Do they have solid rings?

Astronomers at Vanderbilt claim to have identified 675 rogue stars they claim look as though they are inner galaxy stars (more metal because of recycling in the denser center) that were ejected by the black hole. They're red giants. If they came from the core they took about 10 million years to get here, which they suppose means they were yellow stars when they headed out, since apparently red giants don't last more than a few million years. The theory is that a binary system (of which there are plenty) falling into a black hole stands a chance of splitting the kick so that one falls in faster and the other is kicked away fast.

That's quite an addition (if accurate) to the 16 candidates astronomers already have. I can't get at the article yet. I'd like to know why they looked for red giants particularly. If the high "metalicity" ratio (of metals to H and He) they're looking for shows up best in red giants, there are probably a whale of a lot of other slingshot stars around. Of course it could be that they have their estimates for the tail of the distribution of metalicity wrong and these are ordinary stars. And (I wish I could find the report) the popular article didn't mention any velocity measurements. In fact, it said they were checking to see if these were "unusually red brown dwarfs instead of red giants. Because brown dwarfs produce a lot less light than red giants, they would have to be much closer to appear equally bright." Which could mess up velocity measurements...

UPDATE (3-May) to clarify what I mean by the tails of the distribution. The ratio of heavier elements to hydrogen/helium is going to vary star by star. Those that form in areas full of dust from vanished stars will pick up more. A few years scanning stars will give you a distribution of ratios. There'll be some average and a distribution about that average that typically looks a little like a bell curve (if you squint or only look at the part near the average). Far away from the average you typically get tails that don't look like a bell curve's: they drop off too fast or wayy too slow.
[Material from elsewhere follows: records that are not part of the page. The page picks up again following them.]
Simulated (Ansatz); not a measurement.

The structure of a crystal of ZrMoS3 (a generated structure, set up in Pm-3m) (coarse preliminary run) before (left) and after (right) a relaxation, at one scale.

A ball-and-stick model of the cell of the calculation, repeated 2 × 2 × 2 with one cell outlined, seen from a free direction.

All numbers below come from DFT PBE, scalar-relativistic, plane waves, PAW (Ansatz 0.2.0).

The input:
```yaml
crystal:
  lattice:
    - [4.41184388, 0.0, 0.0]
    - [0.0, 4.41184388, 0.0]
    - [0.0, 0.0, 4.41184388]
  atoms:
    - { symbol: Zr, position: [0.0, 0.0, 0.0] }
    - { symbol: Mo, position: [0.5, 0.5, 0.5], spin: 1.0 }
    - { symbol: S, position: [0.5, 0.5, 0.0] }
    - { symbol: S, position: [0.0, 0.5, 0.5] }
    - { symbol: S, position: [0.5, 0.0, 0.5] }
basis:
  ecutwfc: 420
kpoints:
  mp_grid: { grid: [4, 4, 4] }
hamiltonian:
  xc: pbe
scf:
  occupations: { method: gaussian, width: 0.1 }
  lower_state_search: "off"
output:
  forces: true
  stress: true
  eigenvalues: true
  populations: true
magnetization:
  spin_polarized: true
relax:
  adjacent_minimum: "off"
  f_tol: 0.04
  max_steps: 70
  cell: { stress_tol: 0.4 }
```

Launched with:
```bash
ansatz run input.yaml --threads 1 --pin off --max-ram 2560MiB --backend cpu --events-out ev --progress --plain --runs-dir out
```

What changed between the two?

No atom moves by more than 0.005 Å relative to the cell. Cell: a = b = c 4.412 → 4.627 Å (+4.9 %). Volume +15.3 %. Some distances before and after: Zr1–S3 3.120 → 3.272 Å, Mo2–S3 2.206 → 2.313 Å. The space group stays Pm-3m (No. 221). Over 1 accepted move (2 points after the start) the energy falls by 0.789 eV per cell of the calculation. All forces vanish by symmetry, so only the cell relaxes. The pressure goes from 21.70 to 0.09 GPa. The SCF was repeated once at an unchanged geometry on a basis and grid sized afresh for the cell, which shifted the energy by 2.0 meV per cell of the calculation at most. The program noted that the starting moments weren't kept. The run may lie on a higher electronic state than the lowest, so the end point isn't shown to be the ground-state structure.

The point of their exercise is that these distributions aren't the same in the core of the galaxy; the average is higher. So if they underestimate the number of ordinary out-in-the-boondocks stars that have high "metalicity" they'll interpret them as "they don't belong there" type stars.

There are other possibilities as well. For example, if a red giant is in the process of absorbing a few planets, that could drive up the ratio. How much? That depends on how fast planets evaporate and how fast convection is in the outer layer of the star.

The team looked in a relatively clean area between us and Andromeda. Astronomers suspect that the Milky Way has indulged in collisions with other galaxies and clusters. These stars could be relics of some dispersed dust cloud from the center of a star cluster that collided and went away.